The next two songs, “All That” and “Boy Problems,” are also highlights in their own rights: “All That” is a high school slow-dance dream, while “Boy Problems” is a cheery version of Carly’s girlfriend being “so tired of hearing all your boy problems.” But none of these songs prepares you for “Making The Most of The Night,” arguably the star of E•MO•TION. Carly’s lover is broken, as she’s observed, and she’s ready to piece him together. “Here I come now/Baby I’m speeding, and red lights I’ll run/What I got you need it/And I’ll run to your side when your heart is bleeding” show Carly’s passion for helping this man see his potential. Her passionate cry to help her man is shown through every line, and the quick-paced synthesizers help her out.
“Your Type,” the projected next single from “E•MO•TION,” is another pleading track. This time, she knows she’ll never have the guy she’s madly in love with, but she hopes this song will tug some of his heart strings. Admittingly, the lyrics “I’m not the type of girl for you/And I’m not going to pretend/That I’m the type of girl you call more than a friend” and “I used to be in love with you/You use to be the first thing on my mind/I know I’m just a friend to you/That I will never get to call you mine” break my heart.
“Let’s Get Lost,” the latter track, is another “windows down, car ride” song from “E•MO•TION,” which seems like a hidden theme Carly threw at us. “Let’s Get Lost” is a highlight on the album, a cute story about a girl (CRJ, duh!) who was shy to approach a guy, yet he was too good to pass up. The last two stars that shine from “E•MO•TION” are “L.A. Hallucinations” and “When I Needed You” – “L.A.” speaks on the way your mindset changes after being a successful Hollywood artist, and “When I Needed You” is more of the lovey-dovey daydream confection we’ve been falling hard for during the entirety of the album.

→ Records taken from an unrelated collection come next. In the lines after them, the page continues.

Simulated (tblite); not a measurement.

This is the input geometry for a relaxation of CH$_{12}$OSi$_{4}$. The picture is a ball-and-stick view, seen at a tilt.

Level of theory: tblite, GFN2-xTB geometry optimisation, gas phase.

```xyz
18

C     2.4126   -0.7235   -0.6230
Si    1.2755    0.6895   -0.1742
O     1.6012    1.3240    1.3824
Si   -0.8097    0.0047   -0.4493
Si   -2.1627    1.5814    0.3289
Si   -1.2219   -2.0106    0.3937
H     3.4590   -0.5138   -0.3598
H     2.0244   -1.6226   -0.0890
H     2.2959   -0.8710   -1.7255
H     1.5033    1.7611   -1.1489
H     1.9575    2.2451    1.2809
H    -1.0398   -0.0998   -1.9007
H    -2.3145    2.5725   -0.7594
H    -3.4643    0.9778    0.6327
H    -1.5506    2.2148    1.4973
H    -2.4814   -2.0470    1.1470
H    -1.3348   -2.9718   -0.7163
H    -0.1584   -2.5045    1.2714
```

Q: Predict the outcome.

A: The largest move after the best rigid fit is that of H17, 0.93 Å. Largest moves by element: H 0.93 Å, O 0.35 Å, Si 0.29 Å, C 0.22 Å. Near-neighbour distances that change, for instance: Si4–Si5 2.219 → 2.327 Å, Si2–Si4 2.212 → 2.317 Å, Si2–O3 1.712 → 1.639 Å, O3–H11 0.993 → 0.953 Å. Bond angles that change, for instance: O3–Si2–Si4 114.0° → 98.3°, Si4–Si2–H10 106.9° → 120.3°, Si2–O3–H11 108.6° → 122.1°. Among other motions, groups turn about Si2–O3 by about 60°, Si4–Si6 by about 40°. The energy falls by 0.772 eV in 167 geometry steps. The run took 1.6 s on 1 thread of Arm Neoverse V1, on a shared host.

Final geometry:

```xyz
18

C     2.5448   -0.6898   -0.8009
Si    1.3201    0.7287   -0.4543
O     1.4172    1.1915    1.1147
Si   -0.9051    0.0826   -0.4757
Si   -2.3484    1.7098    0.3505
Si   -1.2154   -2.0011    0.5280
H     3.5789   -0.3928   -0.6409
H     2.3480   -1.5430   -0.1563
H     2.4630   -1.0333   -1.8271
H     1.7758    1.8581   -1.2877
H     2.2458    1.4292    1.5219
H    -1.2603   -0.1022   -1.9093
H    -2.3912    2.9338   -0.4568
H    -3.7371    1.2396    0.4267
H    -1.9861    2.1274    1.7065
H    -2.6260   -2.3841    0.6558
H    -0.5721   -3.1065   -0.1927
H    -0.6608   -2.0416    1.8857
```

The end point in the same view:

Overall, if I were worthy enough to give Carly Rae a grade for this perfect album, it would be an A-. The minus is only because there are some songs that could have been scrapped, tracks not even worth of mention. However, filler such is this is a crime committed by many albums.
Many expected Carly Rae to disappear with “Call Me Maybe,” but “E•MO•TION” proves she can play in the big leagues. If you want to see the perfection that is Carly Rae Jepsen’s “E•MO•TION” live, tickets are now on sale for the Philadelphia stop on her “Gimme Love Tour” on Nov. 13 at the Trocadero.